This ding dong of a week out and a week in continued until the middle of September when the vessel was withdrawn from fishing duties for the purpose of embarking the District Captain for the inspection of his coast guard stations. During his time on board I was sorry to see the Commander – a pleasant and sociable shipmate – liable to an occasional lapse, in such a condition that he could scarcely stand on the bridge. The captain, who was on deck took no notice, at least he did not appear to do so. Of course while you can stand and carry on no-one can accuse you of being unfit.

In October the commander, not being well, was placed on the sick list and remained ashore for treatment for several weeks during which period the senior mate was authorised to take charge and continue with the fishing patrol to which we had returned. During one week out in November we struck a heavy south west gale which gave the old craft and the engines a severe testing. The engines were not powerful enough to keep her head on to the wind and sea, consequently it became necessary to set the storm canvas and heave to, thus riding out the gale in that way.

December – the commander now being back to duty – brought with it severe gales and heavy snow storms, making the drift net fishing very trying for the fishermen. Like ourselves, they were not sorry to reach the close of the season. About the 20th the patrol vessels were dismissed, the Seamew returning to the headquarters at Harwich from whence the crew were granted the usual Xmas leave.
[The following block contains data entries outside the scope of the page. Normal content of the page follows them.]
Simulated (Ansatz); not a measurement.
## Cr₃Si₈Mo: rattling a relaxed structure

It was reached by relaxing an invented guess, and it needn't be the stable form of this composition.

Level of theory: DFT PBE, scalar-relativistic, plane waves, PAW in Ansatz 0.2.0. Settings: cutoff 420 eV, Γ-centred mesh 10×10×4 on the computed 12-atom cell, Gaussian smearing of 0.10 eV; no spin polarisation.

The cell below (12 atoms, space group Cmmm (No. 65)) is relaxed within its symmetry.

The smuggling of liquor on board of HM Ships is always considered a serious offence and to show to what extent men will try it on the following little incident will show. The assistant ship’s steward, who had been a petty officer and had been dis-rated in another ship, on one occasion when returning from leave, coming off in a shore boat, instead of coming inboard by the gangway – the deck being clear except for the watchman who turned a blind eye – he climbed in over the bow. It so happened that I came on deck just at the moment that he landed on the deck. Seeing this little irregularity the chief petty officer was sent for and ordered to fall the steward in on the quarter deck, suspecting there was a reason for not using the gangway to get inboard. The chief petty officer was ordered to search the man. Doing this casually there was no result. When ordered to try again, a bottle of whisky was produced. He had laid himself open to severe punishment. I am sure the CPO was sorry for the unfortunate steward and would screen him if he could. Having no desire to see him punished and to give him a chance, the C P O was ordered to break the bottle over the side. With a mild caution he was thus dismissed, the matter to go no further; the watchman, only, being a witness of this little episode.

The second mate, a man of great stature and broad shoulders, with a deep stentorian voice, cultivated on the hills of Devon, had no way of getting the best out of the men. He was for ever rubbing them up the wrong way and yet he would never press a charge against anyone for punishment but his deep-toned voice and strong language would be apt sometimes to turn the men sulky. It was on these occasions that the senior mate was called on to play the part of peace-maker and smooth things out. This was easily done, as the men regarded his outbursts as so much froth and bluster and all on the surface.

He was the greatest authority on the theory of navigation that I had ever sailed with and by figures could prove any problem. The influence of tidal streams or ocean currents could be ascertained by a simple sum in arithmetic. Error of the compass from whatever cause arising could be most easily adjusted. There was little that he did not profess to know about the safe navigation of the ocean highways from all and every aspect.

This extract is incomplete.